Millions of people in over 15 global markets loved the idea. Mass engagement, bundled with micro-targeted content, helped Philips fundamentally change the perception of their brand from a purely electronics company to a pioneer in health tech. So much so that Philips’ brand value rocketed up by $2bn in the same year (Interbrand).
Brands that stand for inspiring ideas are the ones winning in the 21st Century.
Ideas matter.
The average person now sees around 5000 ads a day – more than ever before. Anywhere the eye can see, it’s likely to see an ad.
But if we’ve got advertising coming out of our ears, eyes, knees and toes, why do we keep hearing that it’s obsolete?
The reality is advertising is very much alive and kung-fu kicking - it’s how it’s delivered that’s dying a death.
Media is not the state-of-the-dark-arts profession that it once was. Now anyone wishing to place an ad has easy access to staggering levels of customizable data and performance monitoring tools, all at the click of a Facebook/Google etc. button.
Everything has changed about the way people engage with media, but why is there this mad presumption that ads should still look and sound like ads always have?
Every year brands waste billions of dollars on predictable, disjointed advertising that hardly anyone notices. Traditional, dull and drawn-out processes produce clichéd formulas that people see, but don’t really see.
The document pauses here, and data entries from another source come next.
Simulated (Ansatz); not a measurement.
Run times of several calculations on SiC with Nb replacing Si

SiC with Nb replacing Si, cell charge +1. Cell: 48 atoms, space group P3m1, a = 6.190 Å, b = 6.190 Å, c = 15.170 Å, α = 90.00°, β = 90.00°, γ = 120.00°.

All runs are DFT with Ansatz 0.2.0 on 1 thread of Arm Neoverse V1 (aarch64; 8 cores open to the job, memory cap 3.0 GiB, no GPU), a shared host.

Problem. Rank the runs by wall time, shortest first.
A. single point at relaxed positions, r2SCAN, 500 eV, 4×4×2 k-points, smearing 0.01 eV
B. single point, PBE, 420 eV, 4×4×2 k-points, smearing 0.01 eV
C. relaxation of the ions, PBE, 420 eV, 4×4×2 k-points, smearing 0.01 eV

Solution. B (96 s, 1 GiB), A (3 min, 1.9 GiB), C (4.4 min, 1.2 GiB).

But brilliant creative ideas that instinctively tap into here-and-now are the ones that actually do work – not the pedestrian stuff that comes from over-reliance on research etc. Because regardless of how everything keeps changing, people still respond to fresh, original thinking.
Great ideas capture people’s imagination and hold brands together across platforms, countries and cultures.
Ideas are what build trusting and valuable relationships with millions of people.
Ideas, not ads.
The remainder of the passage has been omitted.